World Premiere at the WEINMANN Inhouse Show
Timber construction enterprises with a craftsman’s background as well as an international audience visited the “WEINMANN-Treff” in St. Johann.
There wasn’t much space left at this year’s "WEINMANN-Treff", the annual in-house exhibition of the woodworking machine manufacturer. As in the previous years, the event took place in the assembly hall in St. Johann-Lonsingen (Swabian Alb, near the town Reutlingen), completed by small stands of 20 co-exhibitors and by lectures, held in a conference room. This time (HOMAG subsidiary) WEINMANN had its focus on timber construction companies with a craftsman’s background. About 250 guests were counted on the two in-house trade fair days (17th and 18th of November). They didn’t just come from German-speaking countries, but also from Northern Europe and the Baltic States, from Poland and from the U.K. Especially in this market, timber construction is beginning to increase noticeably after a phase of stagnation, reports Managing Director Hansbert Ott.
The participation in this year’s in-house exhibition was like a mirror of the economic situation in the field timber construction. Many entrepreneurs wanted to catch up on how to make their own production more efficient. Others had already placed their orders. The large orders for production lines of two German industrial timber manufacturers (Baufritz and Bien-Zenker) were in their final assembly during the “Treff”.

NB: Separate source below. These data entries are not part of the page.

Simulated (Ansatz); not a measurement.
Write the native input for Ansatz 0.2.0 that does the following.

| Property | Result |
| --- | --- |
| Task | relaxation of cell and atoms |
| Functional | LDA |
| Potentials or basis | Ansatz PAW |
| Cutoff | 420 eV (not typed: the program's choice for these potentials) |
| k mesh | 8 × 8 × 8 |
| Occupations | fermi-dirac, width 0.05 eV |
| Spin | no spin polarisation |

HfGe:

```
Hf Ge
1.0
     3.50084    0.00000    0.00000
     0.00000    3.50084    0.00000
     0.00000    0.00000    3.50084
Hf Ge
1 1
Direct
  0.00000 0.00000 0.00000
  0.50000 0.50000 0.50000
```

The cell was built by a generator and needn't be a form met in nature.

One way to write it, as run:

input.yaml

That’s why the space conditions in the assembly hall of the manufacturer were a little tighter than usual.
For example, an automatic frame work station, fed by a six-axis robot (built by HOMAG Automation) was shown. This plant will be installed in the village Schlüchtern during Christmas time. From January it will allow for a production of 700 prefabricated houses per shift and year. Several large manufacturers have used the favor of the hour (favorable interest rates, high demand for housing space, lack of low-priced specialists in rural areas) in order to replace their technically outdated production facilities with state-of-the-art, more efficient machinery with a higher level of automation, said WEINMANN managing director Hansbert Ott .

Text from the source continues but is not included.